Liverpool Central Library hosted a night of tender folk as part the Get It Loud in Libraries project, Getintothis’ Simon Kirk was there to soak up the action in a welcome change of scenery.
Hailing from Ontario, Canada under the moniker of The Weather Station, singer-songwriter, Tamara Lindeman, has been a purveyor of elusive folk numbers for the last ten years, rising to prominence with her 2015 album, Loyalty.
It’s a record filled with intricate finger-picking guitar and local themes, delivered with a woodsy finesse. A nice Sunday morning record that occupied the decks in between Paradise of Bachelors label mate, Steve Gunn, and the majestic William Tyler.
While Loyalty was the high point of her discography, the EP which followed in 2016, What Am I Going to Do With Everything I Know, began a shift in Lindeman’s approach. While still holding folkish leanings, there was a slight shift to a more alt-country sound, with sparse steel guitars adding a new dimension to her ideas.
The altered approached didn’t stop there. Last year, The Weather Station’s self-titled fourth long-player arrived with Lindeman again moving, this time towards a more electric sound. Those Sunday morning vibes quickly diminished into something more instant.
The modest inflections still remain, with her subjects still very much immersed in a grassroots locality, not too dissimilar to what The Constantines achieved throughout their career. It’s no coincidence, either, as The Constantines’ Steven Lambke has been involved with this project, most notably co-writing Mule in the Flowers.
Prior to seeing the Toronot quartet live, I was interested to see which guise of Tamara Lindeman would be on show; the quiet modest folkster, or the more urgent sounds of her new self-titled album? Further mystery is added given the event is being held at the Liverpool Central Library as part of the Get It Loud in Libraries series.
Amid ergonomically friendly computer chairs and shelves containing an array of children’s books, the scene is a first for me. A marriage of rock ‘n’ roll and a studious public space. To add to this juxtaposition, the smell of coffee fills the nostrils as opposed to the stale smells of beer and piss which usually is the case upon entering the customary venue before a show (as Lindeman highlights later during her set).
Support act and Paradise of Bachelors fellow signees, Red River Dialect, kick-start the evening with their brand of tender folk. The performance coincides with the release of their new album, Broken Stay Open Sky, and I must say, it’s a pleasant surprise to hold an ear to their earnest noise. They conjure up of something reminiscent of early Calexico, Dirty Three and The Go-Betweens. It’s a lovely surprise.
The surprises don’t end there, either. Shortly after, as The Weather Station enter the stage, I notice yet another Constantines connection. Keyboardist, Will Kidman, who assumes the role as Lindeman’s right-hand man through the set. Now those electric sounds noted above start to make sense.
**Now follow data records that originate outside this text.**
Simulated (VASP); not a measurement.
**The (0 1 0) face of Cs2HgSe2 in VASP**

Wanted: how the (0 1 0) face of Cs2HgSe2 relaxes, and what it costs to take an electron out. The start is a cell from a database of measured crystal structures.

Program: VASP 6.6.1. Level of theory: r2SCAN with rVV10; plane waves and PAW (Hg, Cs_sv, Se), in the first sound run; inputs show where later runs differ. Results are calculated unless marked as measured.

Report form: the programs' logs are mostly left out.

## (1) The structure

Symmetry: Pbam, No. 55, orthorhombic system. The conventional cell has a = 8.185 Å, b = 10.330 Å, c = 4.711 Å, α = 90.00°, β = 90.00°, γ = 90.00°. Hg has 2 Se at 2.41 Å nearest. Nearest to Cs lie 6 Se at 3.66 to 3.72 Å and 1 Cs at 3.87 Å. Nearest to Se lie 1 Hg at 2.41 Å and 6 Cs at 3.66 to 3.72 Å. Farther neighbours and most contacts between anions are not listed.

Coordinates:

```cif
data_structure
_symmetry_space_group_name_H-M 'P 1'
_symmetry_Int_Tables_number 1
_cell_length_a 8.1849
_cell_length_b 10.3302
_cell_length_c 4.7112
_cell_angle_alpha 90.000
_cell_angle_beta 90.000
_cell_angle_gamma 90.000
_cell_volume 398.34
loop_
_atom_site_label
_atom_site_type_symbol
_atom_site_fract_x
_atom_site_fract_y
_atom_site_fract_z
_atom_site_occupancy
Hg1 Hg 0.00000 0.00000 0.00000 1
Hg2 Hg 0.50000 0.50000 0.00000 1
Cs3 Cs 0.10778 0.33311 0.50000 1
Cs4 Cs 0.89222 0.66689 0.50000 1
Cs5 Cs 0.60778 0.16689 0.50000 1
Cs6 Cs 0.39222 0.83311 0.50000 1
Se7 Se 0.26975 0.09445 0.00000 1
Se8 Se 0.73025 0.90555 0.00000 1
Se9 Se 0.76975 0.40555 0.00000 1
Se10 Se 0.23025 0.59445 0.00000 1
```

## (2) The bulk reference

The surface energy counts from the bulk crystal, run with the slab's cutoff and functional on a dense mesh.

Lindeman begins with two tracks from Loyalty, Personal Eclipse and Way It Is, Way It Could Be. Solid numbers played with consummate ease. Staples from the new album follow, which include Free, You and I (On the Other Side of the World), and Kept It All To Myself.
Sporadically, she interacts with the crowd, attempting to crack several jokes. Members of the small crowd chuckle quietly, appearing more timid than jovial, sub-consciously aware of their surroundings.
There’s a working class stoicism about her songs. Particularly with the fantastic Thirty – the best song she has written to date. This isn’t some pretentious coffeehouse strummer walking through the forest with an acoustic guitar or playing in Greenwich Village to a bunch of hipsters. This feels real.
From front to back, the room captures The Weather Station’s sound perfectly, with the tones reaching the high-ceilings and floating throughout the room. The sparse reverberation of Power reveals just how good the venue holds sound.
The quieter songs are equally enticing, too. Loyalty’s highlight, I Mined, along with Shy Woman and The Most Dangerous Thing About You, seem to have a different energy in the live arena.
The band end with the large electric sound of Tapes – a nice touch to an already impressive set. As displayed throughout the night, Lindeman and her band modestly leave the stage to warm applause.
On record The Weather Station are good. Live, they are a different proposition altogether and a must see act. Red River Dialect. The Weather Station. The venue. A night for all concerned to jump into in the winners’ circle. As James Dean Bradfield of The Manic Street Preachers once sang – “libraries gave us power“. Indeed.